-
Notifications
You must be signed in to change notification settings - Fork 31
Description
It's hard to be sure how exactly zsh-bench is measuring what it claims to be measuring, by looking at its code.
I'm going to trust a screen recording as the source of truth for the prompt times in my machine. I've recorded zim and zsh4humans, 3 times each. Each time the steps are:
- Sleep 1 second. In this time I type
exitand ENTER, so it's used as input in the next steps. - Print the framework name. I consider the counting starts when the output of this print appears in the recording.
- Start a new shell with
HOMEas the specific framework installation dir. I consider the counting ends when the prompt appears.
This translates to: for f in zim zsh4humans; do repeat 3 do; sleep 1; print ${f}; HOME=${PWD:h}/${f} zsh -li; done; done
The steps above are executed in a dir with a git repo with 1,000 directories and 10,000 files, set up using the code here and here.
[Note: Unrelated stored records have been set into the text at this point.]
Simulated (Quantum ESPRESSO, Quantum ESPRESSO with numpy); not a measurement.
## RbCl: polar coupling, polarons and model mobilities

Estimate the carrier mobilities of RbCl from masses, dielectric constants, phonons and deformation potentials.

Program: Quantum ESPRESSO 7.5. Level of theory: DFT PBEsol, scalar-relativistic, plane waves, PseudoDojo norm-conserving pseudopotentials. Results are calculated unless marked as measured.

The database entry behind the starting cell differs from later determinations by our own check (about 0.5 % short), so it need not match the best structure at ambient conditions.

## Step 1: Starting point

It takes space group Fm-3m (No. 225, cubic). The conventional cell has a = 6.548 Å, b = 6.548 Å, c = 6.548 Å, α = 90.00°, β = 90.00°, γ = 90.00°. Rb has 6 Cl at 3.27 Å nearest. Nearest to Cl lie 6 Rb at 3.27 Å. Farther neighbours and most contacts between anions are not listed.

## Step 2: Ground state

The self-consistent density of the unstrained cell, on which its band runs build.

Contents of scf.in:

Each framework was installed with the setup script here and here, respectively for zim and zsh4humans.
This should be enough to guarantee that the recordings are using the same scenario used by zsh-bench.
This is the screen recording:
This is the times extracted from checking the recording frames:
| begin_frame | prompt_frame | frames | ms | |
|---|---|---|---|---|
| zim 1 | 161 | 169 | 9 | 300.000 |
| zim 2 | 200 | 207 | 8 | 266.667 |
| zim 3 | 238 | 246 | 9 | 300.000 |
| zsh4humans 1 | 276 | 282 | 7 | 233.333 |
| zsh4humans 2 | 316 | 321 | 6 | 200.000 |
| zsh4humans 3 | 354 | 359 | 6 | 200.000 |
The recording has 30fps, so each frame represents 33.333ms. We can consider the error of each measurement above to be +/- 33.333ms.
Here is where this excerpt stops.